Now we only need to make sure resources available to the PDF export server are up-to-date.

Remote web server, remote export server

Assume we have deployed our app to the production.org and don't want to host resources from the PDF export server too. App is in accessible globally, there are active users and everything works like charm. If users can see them, PDF export server should see them too, right? Wrong. Because our production server is safe and secure, it uses CORS and CSP headers which effectively block export server from using them. Let's dive into details.
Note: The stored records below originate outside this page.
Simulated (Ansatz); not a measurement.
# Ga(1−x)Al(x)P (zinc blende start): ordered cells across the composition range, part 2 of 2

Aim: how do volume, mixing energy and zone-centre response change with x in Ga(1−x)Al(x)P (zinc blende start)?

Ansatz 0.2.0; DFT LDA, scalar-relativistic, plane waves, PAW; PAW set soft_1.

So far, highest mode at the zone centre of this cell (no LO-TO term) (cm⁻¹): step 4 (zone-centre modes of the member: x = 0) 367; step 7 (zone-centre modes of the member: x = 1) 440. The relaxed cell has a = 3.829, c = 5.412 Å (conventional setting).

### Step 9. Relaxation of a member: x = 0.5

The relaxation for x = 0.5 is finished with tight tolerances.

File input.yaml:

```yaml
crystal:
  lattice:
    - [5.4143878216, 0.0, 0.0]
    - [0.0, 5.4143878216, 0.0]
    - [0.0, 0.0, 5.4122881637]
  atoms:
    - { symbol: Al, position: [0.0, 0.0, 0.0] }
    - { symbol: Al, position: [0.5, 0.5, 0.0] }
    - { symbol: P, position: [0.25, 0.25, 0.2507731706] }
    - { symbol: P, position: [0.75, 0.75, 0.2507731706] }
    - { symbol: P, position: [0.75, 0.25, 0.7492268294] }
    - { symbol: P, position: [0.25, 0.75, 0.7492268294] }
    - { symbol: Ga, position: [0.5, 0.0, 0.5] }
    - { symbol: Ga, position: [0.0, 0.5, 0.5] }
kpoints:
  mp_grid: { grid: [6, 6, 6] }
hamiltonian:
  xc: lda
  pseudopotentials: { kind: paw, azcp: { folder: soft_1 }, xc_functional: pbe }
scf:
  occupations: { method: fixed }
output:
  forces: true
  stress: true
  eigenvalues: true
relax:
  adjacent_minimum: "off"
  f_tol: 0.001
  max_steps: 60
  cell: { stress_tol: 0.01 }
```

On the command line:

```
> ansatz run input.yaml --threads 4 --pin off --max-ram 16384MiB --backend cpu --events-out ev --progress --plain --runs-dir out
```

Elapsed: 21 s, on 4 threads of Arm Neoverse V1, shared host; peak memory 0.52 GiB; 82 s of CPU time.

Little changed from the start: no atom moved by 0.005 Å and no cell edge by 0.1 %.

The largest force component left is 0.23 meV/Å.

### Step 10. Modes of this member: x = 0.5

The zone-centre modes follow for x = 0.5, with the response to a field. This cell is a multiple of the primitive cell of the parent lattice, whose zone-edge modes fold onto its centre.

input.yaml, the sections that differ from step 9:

Assume we've configured web server to be strict and set these headers:

Content-Security-Policy: default-src 'self'
Access-Control-ALlow-Origin: http://production.org

In our production app we used this config for the Grid:

new Grid({
    features : {
        pdfExport : {
            exportServer : 'http://example.com:8081',
            translateURLsToAbsolute : 'http://production.org/app'
        }
    }
})

So when we export we send the following HTML to the server:

<html>
    <head>
        <link rel="stylesheet" href="http://production.org/app/app.css">
    </head>
    <body>
    </body>
</html>

Let's see requests

                                         ┌──────────────────── example.com ──────────────────────────────────────────
                                         │
browser  web server (production.org)     │ PDF export server (example.com:8081)                                puppeteer page
   │           │                         │                   │                                                          │
   │ POST request with index.html        │                   │                                                          │
   │───────────│─────────────────────────│──────────────────>│                                                          │
   │           │                         │                   │ Server creates page and puts index.html                  │
   │           │                         │                   │─────────────────────────────────────────────────────────>│
   │           │                         │                   │                    GET http://production.org/app/app.css │
   │           │<────────────────────────│───────────────────│──────────────────────────────────────────────────────────│
   │           │  app.css                │                   │                                                          │
   │           │ ────────────────────────│───────────────────│─────────────────────────────────────────────────────────>│
   │           │                         │                   │         GET http://production.org/app/fonts/myfont.woff2 │
   │           │<────────────────────────│───────────────────│──────────────────────────────────────────────────────────│
   │           │  myfont.woff2           │                   │                                                          │
   │           │ ────────────────────────│───────────────────│─────────────────────────────────────────────────────────>│
   │           │                         │                   │                (PDF passed from puppeteer to the server) │ 
   │           │                         │                   │<─────────────────────────────────────────────────────────│
   │ POST response with generated PDF as │payload            │                                                          │
   │<──────────│─────────────────────────│───────────────────│                                                          │
                                         └───────────────────────────────────────────────────────────────────────────

But our PDF looks incorrect again, no styles and fonts are applied. Why? Because puppeteer page does not have origin. That's right, server creates page with no address (origin) and puts HTML content directly to it. So when browser checks security headers it realizes page is not allowed to use those resources.

We need to set page origin. We can do it by providing clientUrl. It is a URL that puppeteer navigates to before replacing page content with our index.html. From server's point of view page is not a regular client which is browsing http://production.org/app

Of course, we can let PDF export server to have a local copy of resources like in the scenario with local web server and remove export server.

Troubleshooting

It is difficult to see what's going on in the export server - it is remote, it uses headless browser. Before diving into debugging actual server we may try using extensive logging:

$ node src/server.js --verbose

This config will log page errors and if there were problems loading resources you can see similar message in the log file:

2022-05-13T14:58:47.745Z error: [Worker@3qj8yt1k45egung7cd13n] Page 3/50 reports: Access to font at 
'http://localhost/grid/resources/fonts/Lato-Regular.woff2' from origin 'null' has been blocked by CORS policy: No 
'Access-Control-Allow-Origin' header is present on the requested resource.
location: about:blank